Let's talk about pitcher pace...

Justin K. Aller

Pitcher Pace is a statistic introduced by Fangraphs that dates back to 2007 on their pitching leaderboards. The premise behind the statistic is extremely easy to grasp: It is the average time (in seconds) that elapses between pitches.

Twenty-two and six-tenths seconds.

That was the league average time between pitches in the MLB last season. On average, there are 292 pitches per major league game. Excluding the first pitches (since there was no pitch prior) by both teams for nine innings, that leaves 274 pitches per game. Thus, after simple multiplication and a necessary unit conversion, the time spent between pitches amounts to roughly 103 minutes.

According to this article from ESPN, the average MLB game lasted two hours and fifty-eight minutes in 2013. That means that nearly 58% of a baseball game is spent between pitches, with virtually no real action taking place. Sure, diehard baseball fans are able to find joy in the intricacies of the game, but does this apply to the average fan? How about the casual fan? I know I enjoy watching Adam Wainwright display the guts to shake off Yadier Molina with two outs, two strikes, and runners in scoring position, but I highly doubt this can be classified as the norm.

There is a rule (8.04) for pitcher pace, but it is rarely enforced, if at all. In 2007, they reduced the time between pitches with no one on base from 20 seconds to 12 seconds, and the price for each violation is a Ball awarded to the batter in the count. The reasoning behind this "rule" is summed up in Official Rules:

"The intent of this rule is to avoid unnecessary delays. The umpire shall insist that the catcher return the ball promptly to the pitcher, and that the pitcher take his position on the rubber promptly. Obvious delay by the pitcher should instantly be penalized by the umpire."

Though the rule makes sense, the league averages for pitcher pace since 2007 (~21.8 seconds and trending upward) show that this rule is simply not being enforced. There is one possible explanation for this, but I find it extremely hard to believe. To my knowledge, there is no rule for the amount of time "allowed" between pitches when runners are on base. Pitchers could be taking exponentially longer with runners on base and subsequently inflating the pitcher pace averages. Though unlikely, this is definitely something worth taking a look at, but I don't believe this data is available to the public, so one would have to acquire it on his/her own (by bringing a stopwatch to a game).

What about the individual Cardinals pitcher paces from last season?

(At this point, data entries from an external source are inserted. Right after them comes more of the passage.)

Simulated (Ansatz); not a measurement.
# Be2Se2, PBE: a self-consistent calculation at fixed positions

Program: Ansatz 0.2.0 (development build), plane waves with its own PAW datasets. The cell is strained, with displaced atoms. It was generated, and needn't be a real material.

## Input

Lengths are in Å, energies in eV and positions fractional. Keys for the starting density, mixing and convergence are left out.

In just under 1,500 innings pitched in 2013, the Cardinals average pitcher pace was 22.2 seconds—slightly faster than the league average. Seth Maness (18.8 seconds) and Michael Wacha (19.6 seconds) were the fastest, but even they took too long according to Rule 8.04. Statistically, Randy Choate (26.1) has been the third slowest between pitches of any Cardinals pitcher—behind Russ Springer (26.4) and Andy Cavazos (who?!; 26.3).

An average of 22.2 seconds between pitches is not only too slow for the current rule (12 seconds), but also the old rule (20 seconds), and before I get into a possible "fix" for this "problem," let's go over some outliers. In short, position players don't mess around. Though all are extremely small sample sizes, Rob Johnson (12.3), Scott Spiezio (12.9), Skip Schumaker (12.9), Aaron Miles (13.8), and Joe Mather (15.7) round out the top five for fastest Cardinals "pitchers" in terms of pace. Around the league, Mark Buehrle (16.7) is one of the fastest, and Rafael Betancourt (30.8) has been the slowest.

So what can be done? If anything needs to be done of course...

Back in 2011, the SEC of the NCAA incorporated use of an on-field "pitch clock" in hopes of speeding up games. NCAA pitchers have 20 seconds between pitches with no runners on base. It may be the old MLB rule of 20 seconds, but at least the umpires have a concrete measure of actually enforcing it. Plus, with a league average pace of just under 23 seconds, even this would be considered an "improvement." With seemingly no new articles on the topic since 2011, I checked Twitter to see if the rule is actually enforced:

Thus, it appears it is at least somewhat enforced, which is much better than not being enforced at all in the big leagues. Most baseball fans enjoy the fact that there is no clock in baseball, and I completely understand that. However, with an MLB executive stating that games should be shortened to seven innings, I would much rather "fix" something that is already in the rule book than do something as drastic as removing innings from the game. Now, would they ever shorten the game to seven innings? Probably not, but it is at least worth noting.

How much shorter would a game be with a 12-second pitch clock? I really don't know, but at the same time, I am not at all opposed to at least trying it out. I love baseball. I always have and I always will, but I have many friends that don't like the game all that much, largely because of the downtime between pitches. Would this help? What are your thoughts?